I can't seem to find the size of these batteries (ie Group 31, etc.) Do you know what size they are?

My current batteries are Deka Intimidator Group 31 AGMs. They came with the boat and they are 2018 manufacturer dated
 
Also re the lithium batteries... I thought I read that marine insurers for boats in the United States were not insuring 99% of lithium batts. The only ones passing the insurance test were manufactured here in the United States, with charging systems made in the US, and installed by qualified/approved lithium battery professionals. Has that situation changed?


Janice, I can't speak to other peoples experiences, but here was our experience.

We removed our existing AGM house battery bank and installed a 1200ah LiFePO4 house battery bank. We also installed new wiring, new main buses, Victron Quattro 12/500 inverter charger, Victron BMS-712 with shunt, Touch Screen 50 and Cerbo GX and associated circuit protection, battery switches, etc. Also solar, but that's another story.

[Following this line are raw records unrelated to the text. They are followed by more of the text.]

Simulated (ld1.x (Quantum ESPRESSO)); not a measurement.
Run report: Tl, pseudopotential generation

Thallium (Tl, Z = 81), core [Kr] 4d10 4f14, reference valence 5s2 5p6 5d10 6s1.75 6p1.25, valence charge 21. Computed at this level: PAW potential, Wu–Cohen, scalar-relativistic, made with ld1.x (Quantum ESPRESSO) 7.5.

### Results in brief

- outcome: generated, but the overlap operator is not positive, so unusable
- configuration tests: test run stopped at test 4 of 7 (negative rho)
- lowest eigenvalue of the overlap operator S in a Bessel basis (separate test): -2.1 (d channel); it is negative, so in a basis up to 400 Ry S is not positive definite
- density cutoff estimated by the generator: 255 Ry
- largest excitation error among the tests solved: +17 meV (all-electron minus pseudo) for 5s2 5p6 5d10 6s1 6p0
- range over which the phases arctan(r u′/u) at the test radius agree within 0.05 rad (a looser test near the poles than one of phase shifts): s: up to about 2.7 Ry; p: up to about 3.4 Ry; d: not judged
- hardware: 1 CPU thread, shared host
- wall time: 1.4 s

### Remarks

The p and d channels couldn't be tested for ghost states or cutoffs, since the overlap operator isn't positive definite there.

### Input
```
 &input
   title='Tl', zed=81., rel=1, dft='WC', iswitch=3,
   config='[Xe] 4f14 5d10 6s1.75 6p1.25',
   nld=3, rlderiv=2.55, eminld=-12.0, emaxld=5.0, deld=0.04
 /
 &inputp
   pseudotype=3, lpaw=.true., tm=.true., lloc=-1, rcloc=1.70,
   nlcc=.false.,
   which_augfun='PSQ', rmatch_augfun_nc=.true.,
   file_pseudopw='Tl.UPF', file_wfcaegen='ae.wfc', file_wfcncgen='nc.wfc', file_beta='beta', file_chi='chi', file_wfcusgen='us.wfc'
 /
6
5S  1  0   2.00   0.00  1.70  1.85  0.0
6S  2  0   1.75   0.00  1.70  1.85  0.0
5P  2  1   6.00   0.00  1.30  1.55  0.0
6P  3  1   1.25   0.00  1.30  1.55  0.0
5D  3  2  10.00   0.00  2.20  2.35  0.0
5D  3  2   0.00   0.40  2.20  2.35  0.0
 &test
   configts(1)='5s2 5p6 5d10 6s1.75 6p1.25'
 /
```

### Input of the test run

Although the batteries ARE manufactured (or at least assembled) in the United States, the charging system (Victron) is in the Netherlands.

I am NOT an "approved lithium battery professional", but with my background, and my research, I am confident that I am "qualified" to design and install the system I put in.

As a side note, many people state that lithium and solar MUST be installed by qualified/trained/certified ABYC certified technicians . . . .

Yeah, about that . . . . Two years ago when I was contemplating upgrading our house battery system, I contacted ABYC and asked them for a list of ABYC technicians on the West Coast of the United States "Qualified and trained" to install solar and LiFePO4 systems on boats. There were three. That's right, THREE ONLY on the entire West Coast of the United States. If I remember correctly, one was in the Los Angeles area, one in San Diego, and the third in Seattle. . . . .I called the one in Seattle, and he stated, "Well, I'm QUALIFIED, but not really CERTIFIED by anyone to install LiFePO4, as they're so new, and by the way, I'm two years out on new install work . . . ."
I have no idea how many technicians "Qualified, Trained, and Certified" by ABYC there now are on the West Coast now, in October of 2023, but I suspect they are still pretty rare . . . . .

On another side note: I have spoken to several "professionals" who claim to be "Trained and Certified" to install LiFePO4 systems, who after a brief conversation prove that they really shouldn't be relied upon to change a light switch in a floor lamp . . . .:eek:, but they are "Qualified and Certified" . . . . see? . . . , it says so right on their business cards! . . . . but when you ask for specifics as to who exactly they are certified BY . . . well it gets pretty murky at that point.

Anyway, with help from others, and with research, I designed, purchased, and installed a system that to the best of my knowledge complies with all the recommendations of ABYC E-13, as well as generally accepted practices in the marine industry.

We have clearly disclosed to two separate insurers, Red Shield, and Markel Insurance that we have LiFePO4 installations on our boat, and they had no issues with issuing insurance policies, with no restrictions whatsoever associated with LiFePO4.

Note: The only reason we changed from Red Shield to Markel was because Red Shield could not support our current navigation, or cruising area (Mexico).

If you need more info on LiFePO4 and insurance, I suggest you contact Peter Ricks of Novamar Insurance at:

2100 Westlake Ave N, Suite 103, Seattle, WA 98109; (800) 823-2798/ (206) 350-5051/ fax(206) 281-8036

Oh, and by the way, we absolutely LOVE our LiFePO4 house bank and the solar we designed and installed!!!